The tax hike is the part of the budget that is getting the most attention, but the County Council took another unusual step: it refused to fund part of the county employees’ collective bargaining agreements.  Labor has taken notice.

Salary increases in the county’s collective bargaining agreements are comprised of three main components.  First, there is a general wage adjustment that all employees receive.  Second, there is a service increment, also called a step increase, that employees who are not at the top of the salary scale for their classification receive.  Third, there is a longevity increment that is received only by employees who are at the top of their scale and have completed twenty years of service.  All of these items, along with many others, are negotiated by the three county employee unions (MCGEO, the Fire Fighters and the Police) and the Executive and codified in collective bargaining agreements.  The agreements then go to the council, which can decide to fund all, some, or no items that create economic costs.

During the Great Recession, the employees received no raises of any kind in Fiscal Years 2011, 2012 and 2013.  Afterwards, the unions negotiated for and received general wage adjustments, steps and longevity increments as well as “make-up steps.”  The latter were intended to compensate the employees for steps they did not receive during the recession.  The unions won make-up steps in Fiscal Years 2014, 2015 and 2017 (this year’s budget) with the exception of the Fire Fighters this year.  During these years, the combined general wage adjustments, steps and make-up steps ranged from 6.8% to 9.8% per year.

This year, the council approved MCPS’s funding increase on the condition that some of the money scheduled to fund MCPS employees’ raises be instead redirected to hire teachers and other staff.  The school board agreed.  In order to maintain equity between MCPS employees and county employees, the council insisted that the county unions give up some of their raises and primarily targeted their make-up steps.  The council refused to fund eight items in the collective bargaining agreements which together totaled $4.1 million in savings in Fiscal Year 2017, leaving the unions with raises of 4.5 percent.  Only Council Member Marc Elrich voted with the unions.
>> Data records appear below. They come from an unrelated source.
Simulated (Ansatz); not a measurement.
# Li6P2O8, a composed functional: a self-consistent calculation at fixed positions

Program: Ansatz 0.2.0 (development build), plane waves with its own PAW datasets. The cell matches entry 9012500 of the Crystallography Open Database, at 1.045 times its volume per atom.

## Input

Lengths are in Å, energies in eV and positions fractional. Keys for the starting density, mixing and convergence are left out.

The county unions were outraged.  MCGEO, the largest of them, published a scathing response on its website, blasting the council as “hypocrites” who engage in “public manipulation in order to achieve what looks like sound fiscal management while achieving nothing.”  The council had approved make-up steps and total salary increases of 6.8-9.8% in both 2014 and 2015, so what had changed now?  The difference is that few people were paying attention in those two years because a tax hike was not on the table.  Now that a large tax hike was being considered, big raises were not politically feasible.  Hence MCGEO’s anger.

Justified or not, the council had achieved $4.1 million in savings by trimming employee salary increases.  That money could have been used to reduce the property tax increase, but that’s not what happened.  Why not?  We will have more in Part Five.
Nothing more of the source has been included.